The Clearly Podcast

Dealing with Large Datasets

Summary

This week we look at big datasets.  And we should be clear, we are simply talking about large volumes - not "Big Data" as defined by volume, variety, and velocity.

We discuss options such as using Analysis Services to offload the data processing workloads away from Power BI.  Premium per User is now in public preview, so this could offer a more cost effective long term solution for managing large datasets in Power BI.

Direct Query does offer a last-resort solution but typically this is the least performant option, so should be used with caution since slow performance will put users off using the tool.

We discuss monitoring performance, and managing a changing landscape.  A report with a low volume of data today could become a large dataset in time and need the approach changing.

Finally, we come to data quality - and why it should get fixed at source not in the reporting tool.

You can download Power BI Desktop from here.

If you already use Power BI, or are considering it, we strongly recommend you join your local Power BI user group here.

Transcript

Andy: Hey everyone, welcome to the Clearly Podcast Episode 6: Dealing with Large Datasets. Today, we’ll discuss how to manage large datasets effectively, including the tools and techniques that can help.

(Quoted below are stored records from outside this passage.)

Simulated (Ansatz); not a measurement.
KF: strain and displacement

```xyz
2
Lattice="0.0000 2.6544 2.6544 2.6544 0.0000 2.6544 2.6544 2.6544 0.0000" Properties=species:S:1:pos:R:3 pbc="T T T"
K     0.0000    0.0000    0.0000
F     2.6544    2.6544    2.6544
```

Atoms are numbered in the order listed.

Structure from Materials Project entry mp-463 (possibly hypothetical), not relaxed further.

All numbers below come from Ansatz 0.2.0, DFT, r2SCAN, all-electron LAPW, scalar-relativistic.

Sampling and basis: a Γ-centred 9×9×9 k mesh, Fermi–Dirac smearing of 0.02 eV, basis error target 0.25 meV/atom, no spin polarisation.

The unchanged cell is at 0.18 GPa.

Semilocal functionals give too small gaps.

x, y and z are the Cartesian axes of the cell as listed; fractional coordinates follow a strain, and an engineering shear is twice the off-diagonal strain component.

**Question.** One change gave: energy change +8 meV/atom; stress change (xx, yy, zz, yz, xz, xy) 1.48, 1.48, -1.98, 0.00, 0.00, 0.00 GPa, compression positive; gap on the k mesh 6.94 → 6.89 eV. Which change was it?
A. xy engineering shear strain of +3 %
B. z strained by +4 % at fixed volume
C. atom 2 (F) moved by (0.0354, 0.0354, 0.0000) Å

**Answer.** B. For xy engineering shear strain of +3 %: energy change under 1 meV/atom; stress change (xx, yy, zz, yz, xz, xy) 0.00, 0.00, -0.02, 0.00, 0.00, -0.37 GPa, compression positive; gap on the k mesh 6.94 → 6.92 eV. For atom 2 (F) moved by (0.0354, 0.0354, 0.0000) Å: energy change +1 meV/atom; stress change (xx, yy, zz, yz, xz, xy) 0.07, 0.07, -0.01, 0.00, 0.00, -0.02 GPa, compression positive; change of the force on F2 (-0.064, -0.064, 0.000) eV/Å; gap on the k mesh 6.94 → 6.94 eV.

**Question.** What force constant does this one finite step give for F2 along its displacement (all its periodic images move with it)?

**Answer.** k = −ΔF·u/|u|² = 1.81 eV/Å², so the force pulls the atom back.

Shailan: First off, a small dataset is something that can fit into Excel. A large dataset, on the other hand, is something with over 100 million rows or transactions. For instance, we’ve dealt with datasets where thousands of transactions per second were coming from various locations.

Tom: It's not just the number of rows, but also the number of columns. For example, a dataset with 100 million rows and only three columns might still be manageable. However, when you have 20 or 30 columns, even 10 million rows can become challenging.

Andy: Indeed, large datasets require different management techniques. With smaller datasets, you can handle data quality at a transactional level. But with millions of rows, that’s impractical. Tom, what are the main tools for managing big datasets?

Tom: First, question if you need all the data. Reduce the dataset before importing it into tools like Power BI. If you need every row and column, consider using SQL Server Analysis Services or premium capacities in Power BI. Direct Query should be a last resort due to performance issues.

Andy: Being minimalistic is key. Only carry the data you absolutely need. This reduces the load and helps in maintaining performance.

Shailan: Using the right visuals is crucial. Some visuals can lag with large datasets. Also, perform calculations at the query level rather than on-the-fly in the report to enhance performance.

Andy: Responsiveness is critical. Users won’t use reports that take too long to load. We once reduced the load time of a report from 7 minutes to just a few seconds by optimizing the model and visuals.

Tom: Treat reporting as an iterative process. Regularly review and optimize your reports as data grows and business needs change.

Shailan: Implement a data quality dashboard to highlight anomalies, duplications, and errors. This helps in maintaining data quality over time.

Andy: Data quality should be an ongoing process, not a one-time event.

Tom: Absolutely. Users should report any issues they encounter to help maintain data quality and performance.

Andy: If there’s one takeaway from today, it’s to be ruthless with the data you carry. Only use what you absolutely need.

Shailan: And ensure you implement and maintain proper query and calculation optimizations.

Tom: Regularly review your reports and keep an eye on data usage statistics.

Andy: For more information, visit our website or Microsoft's resources on big data. We also have relevant blogs and upcoming podcasts on related topics. Thank you for joining us. We’ll be back on December 6th with more on Power BI row-level security. Until then, stay safe and take care. Goodbye!